Influence of the substitution position on spin communication in photoexcited perylene-nitroxide dyads

Abstract

By virtue of the modularity of their structures, their tunable optical and magnetic properties, and versatile applications, photogenerated triplet-radical systems provide an ideal platform for the study of the factors controlling spin communication in molecular frameworks. Typically, these compounds consist of an organic chromophore covalently attached to a stable radical. After formation of the chromophore triplet state by photoexcitation, two spin centres are present in the molecule that will interact. The nature of their interaction is governed by the magnitude of the exchange interaction between them and can be studied by making use of transient electron paramagnetic resonance (EPR) techniques. Here, we investigate three perylene-nitroxide dyads that only differ with respect to the position where the nitroxide radical is attached to the perylene core. The comparison of the results from transient UV-vis and EPR experiments reveals major differences in the excited state properties of the three dyads, notably their triplet state formation yield, excited state deactivation kinetics, and spin coherence times. Spectral simulations and quantum chemical calculations are used to rationalise these findings and demonstrate the importance of considering the structural flexibility and the contribution of rotational conformers for an accurate interpretation of the data.

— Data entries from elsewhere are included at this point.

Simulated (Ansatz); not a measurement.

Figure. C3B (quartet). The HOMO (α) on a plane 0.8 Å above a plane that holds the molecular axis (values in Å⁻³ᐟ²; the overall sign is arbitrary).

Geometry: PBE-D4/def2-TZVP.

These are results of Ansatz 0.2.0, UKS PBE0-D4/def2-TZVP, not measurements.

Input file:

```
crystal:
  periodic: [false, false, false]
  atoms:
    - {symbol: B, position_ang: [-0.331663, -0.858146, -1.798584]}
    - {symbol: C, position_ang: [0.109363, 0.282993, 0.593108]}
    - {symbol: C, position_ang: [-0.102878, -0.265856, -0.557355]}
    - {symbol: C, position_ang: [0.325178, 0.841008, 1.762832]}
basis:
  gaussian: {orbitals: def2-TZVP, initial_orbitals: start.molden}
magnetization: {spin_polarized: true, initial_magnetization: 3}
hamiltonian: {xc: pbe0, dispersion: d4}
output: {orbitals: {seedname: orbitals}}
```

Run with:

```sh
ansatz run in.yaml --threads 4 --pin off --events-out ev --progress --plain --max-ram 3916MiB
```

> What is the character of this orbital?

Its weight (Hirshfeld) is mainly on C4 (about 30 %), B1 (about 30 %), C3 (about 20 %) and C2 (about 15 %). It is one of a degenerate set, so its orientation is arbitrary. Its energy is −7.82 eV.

Fig. 1. Structural building blocks of the three investigated perylene-based dyads and photoscheme of a chromophore in the absence and presence of an interacting stable radical. Nomenclature: per–1-eTEMPO: R¹ = eTEMPO, R² = R³ = H; per–2-eTEMPO: R² = eTEMPO, R¹ = R³ = H; per–3-eTEMPO: R³ = eTEMPO, R¹ = R² = H. The positions 1, 2, and 3 of the perylene core are referred to as the bay, ortho, and peri-positions, respectively. The numeric superscripts in the photoschemes indicate the spin multiplicity. Abbreviations: R-radical, EISC-enhanced intersystem crossing, EIC-enhanced internal conversion, EET-excitation energy transfer, ET-electron transfer.

Fig. 2. Normalised UV-vis absorption (solid lines) and fluorescence (dashed lines) spectra of the three bromoperylene precursors in toluene. The black vertical lines indicate the positions of the absorption and fluorescence intensity maxima of perylene. To the right, the optimised molecular structures are shown. The black arrow indicates the orientation of the transition dipole moment calculated at the CAM-B3LYP/def2-TZVP level of theory.

Fig. 3. Contour plots of the fsTA data recorded for the three perylene–eTEMPO dyads dissolved in toluene solution at room temperature after photoexcitation at 400 nm. (a) per–1-eTEMPO, (b) per–2-eTEMPO, (c) per–3-eTEMPO. The red and blue colour coding in the contour plot represents positive and negative signals, respectively. The vertical coloured lines indicate the positions corresponding to the kinetic traces shown in the left panel, while the dotted horizontal lines indicate the time delays associated with the spectra shown on the right.

Fig. 4. Transient continuous wave EPR (trEPR) spectra of per–1-eTEMPO, per–2-eTEMPO, and per–3-eTEMPO at 0.8 μs after laser excitation recorded at the X-band in frozen toluene solution at 80 K together with quartet state simulations using a spin Hamiltonian approach. The simulation is shown as a black solid line, the relative quartet state populations are shown next to the data and the complete set of simulation parameters can be found in the ESI.

Fig. 5. Spin echo decay for per–1-eTEMPO, per–2-eTEMPO and per–3-eTEMPO measured at the Q-band in frozen toluene solution at 80 K in the dark (a) and after photoexcitation at 435 nm (b). The spin coherence times (T_m), obtained from a stretched exponential fit, are indicated. Any residual dark state signal was suppressed during the quartet state T_m measurements by application of a pre-saturation pulse.

Fig. 6. Ground state conformations and rotational barriers calculated for per–1-eTEMPO, per–2-eTEMPO, and per–3-eTEMPO, employing a relaxed surface scan (BP86/def2-TZVP). The calculated excited state exchange interactions J_TR and relative occupation probabilities P (at two different temperatures) are indicated underneath the respective ground state structures.